Revelation through dreams accompanied by theatrical lighting, physical effects and expressionist uses of colour flaring the frame - all make it feel similar to the unreality of Eyes Wide Shut. The dream and the memory all hiding what has motivated everything we’ve just seen. It’s an odd entry into Hitchcock’s filmography but also makes complete sense - it has a bit of everything that has ever interested him. What starts as Psycho, climbs to Vertigo, followed by hints of Blackmail to leave people with a vague memory of Spellbound. This might be the most Hitchcock film of all - and thats probably why it’s his most controversial.

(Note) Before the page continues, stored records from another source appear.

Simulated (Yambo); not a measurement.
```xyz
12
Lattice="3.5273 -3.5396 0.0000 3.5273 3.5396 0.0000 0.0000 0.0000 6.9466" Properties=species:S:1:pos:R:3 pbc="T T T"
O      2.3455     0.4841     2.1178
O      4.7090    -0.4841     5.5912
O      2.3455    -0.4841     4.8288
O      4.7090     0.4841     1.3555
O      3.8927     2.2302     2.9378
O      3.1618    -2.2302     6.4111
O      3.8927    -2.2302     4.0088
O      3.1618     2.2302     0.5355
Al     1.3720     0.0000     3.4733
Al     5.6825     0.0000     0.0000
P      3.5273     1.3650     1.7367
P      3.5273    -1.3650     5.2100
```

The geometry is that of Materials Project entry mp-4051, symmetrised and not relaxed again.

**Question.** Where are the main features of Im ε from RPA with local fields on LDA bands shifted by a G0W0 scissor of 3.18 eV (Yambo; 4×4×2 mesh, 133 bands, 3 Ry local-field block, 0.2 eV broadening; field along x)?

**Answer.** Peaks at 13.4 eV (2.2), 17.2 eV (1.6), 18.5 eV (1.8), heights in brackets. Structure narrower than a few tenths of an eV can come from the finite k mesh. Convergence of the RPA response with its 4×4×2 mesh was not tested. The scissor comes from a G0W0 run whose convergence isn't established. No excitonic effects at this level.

TL;DR why should I spend exactly 2 hours 10 minutes of my precious life watching this? Tippi Hedren stars as a compulsive thief with a hidden past that makes her terrified of sex, the colour red makes a lot of panic attack inspiring cameos - all the while accompanied by Sean Connery’s controlling and dangerously caring lover - whose oddly plucked eyebrows do distract for at least a 1/3 of the runtime.
*Available for free on Britbox or a small rental fee on Amazon, Youtube, Google Play, Sky Store and Apple TV*
Fact: Hitchcock originally wanted to cast Grace Kelly in the lead but as a Princess, the family disagreed with her taking on a role in a film with such ‘lewd’ themes.